Twickenham (United Kingdom) (AFP) - England's Sam Underhill was denied a late and potentially match-winning try as world champions New Zealand came from 15-0 down to win 16-15 at a rainswept Twickenham on Saturday.
Just four minutes remained when England thought they were about to record just an eighth win in 41 Tests against the All Blacks when Courtney Lawes charged down replacement TJ Perenara's kick and Underhill, weaving his way past Beauden Barrett, crossed.
But French referee Jerome Garces, after consulting South African television match official Marius Jonker, decided Lawes had been marginally offside and disallowed the score to the dismay of a capacity Twickenham crowd of over 82,000.

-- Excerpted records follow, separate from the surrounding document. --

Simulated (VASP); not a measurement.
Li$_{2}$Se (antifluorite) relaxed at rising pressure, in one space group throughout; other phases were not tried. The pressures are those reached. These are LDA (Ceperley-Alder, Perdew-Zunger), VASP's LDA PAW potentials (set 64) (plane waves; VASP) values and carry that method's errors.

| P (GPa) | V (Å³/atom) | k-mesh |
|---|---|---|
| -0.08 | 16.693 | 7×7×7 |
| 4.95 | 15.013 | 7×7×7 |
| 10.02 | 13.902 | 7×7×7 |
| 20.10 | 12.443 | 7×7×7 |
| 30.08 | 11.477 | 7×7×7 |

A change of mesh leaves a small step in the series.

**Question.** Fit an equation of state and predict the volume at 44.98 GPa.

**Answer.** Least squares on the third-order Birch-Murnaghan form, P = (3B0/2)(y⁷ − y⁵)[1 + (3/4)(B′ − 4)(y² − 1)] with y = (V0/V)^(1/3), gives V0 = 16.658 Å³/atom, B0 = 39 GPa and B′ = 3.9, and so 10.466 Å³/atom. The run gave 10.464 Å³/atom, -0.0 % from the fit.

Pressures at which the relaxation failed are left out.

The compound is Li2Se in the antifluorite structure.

New Zealand had earlier recovered from the shock of England's impressive start to be just five points down at half-time thanks to fullback Damian McKenzie's converted try and a Barrett penalty.
Fly-half Barrett's second-half drop-goal and penalty then proved the decisive scores in what was the first England-New Zealand clash for four years -- and one that took place fewer than 12 months out from the 2019 World Cup in Japan.
It took England, fresh from an unconvincing and try-less 12-11 home win over South Africa last weekend, fewer than two minutes to score the first try.
England co-captain Farrell's well-judged kick-off, which allowed his chasers to compete for the ball in the air, was knocked on by New Zealand lock Brodie Retallick.
England's ensuing scrum was solid, with forwards Kyle Sinckler and Maro Itoje then leading the charge into the All Blacks' 22-metre area.
Scrum-half Ben Youngs's floated cut-out pass then found Ashton who, taking advantage of some inexplicably slack marking, used the wet turf to slide in at the right corner rather than celebrate with his customary 'Ash splash'.
It was a stunning way for the Sale wing to mark his first England start in four years and his 20th try in 41 career Tests.
Farrell saw a difficult touchline conversion hit the right post but, with England dominating territory, the fly-half extended the lead to 8-0 with a 10th-minute drop-goal.
Long-range kick specialist Elliot Daly's penalty then set-up a line-out just 10 metres from the New Zealand try-line.
England won their own ball and a powerful driving maul saw co-captain Hartley, their New Zealand-born hooker, driven over for a 24th-minute try by the posts. Farrell added the simple conversion and England, against all expectations, led 15-0.
By this stage openside flanker Underhill, recalled in place of the injured Tom Curry had already made a number of important tackles.
England were playing classic wet-weather rugby.
But mistakes towards the end of the first half cost them dear.
They allowed McKenzie to make ground after missing a couple of first-up tackles, with England wing Jonny May eventually penalised for offside as he intercepted a pass.
The All Blacks declined a kickable penalty to opt for a scrum 12 metres out.
Their setpiece was solid and Barrett's clever inside pass allowed the onrushing McKenzie to go over on the cutback for a 39th-minute try that Barrett duly converted.
With barely a minute left in the half, Farrell then carelessly kicked the re-start directly into touch, allowing New Zealand a scrum on the half-way line.
The All Blacks gained field position off the setpiece and further England indiscpline allowed Barrett to knock over a penalty in front of the posts.
New Zealand nearly caught England cold right at the start of the second half after a jinking McKenzie sliced his way through before linking with Ben Smith and Aaron Smith only for wing Rieko Ioane to drop the scrum-half's pass when a try was in sight.
But they did cut England's lead to two points when Barrett landed a drop-goal -- his first at this level.
As so often, New Zealand weathered both the conditions and their opponents' impressive early start, with Barrett's penalty on the hour giving them a one-point lead that turned out to be just enough.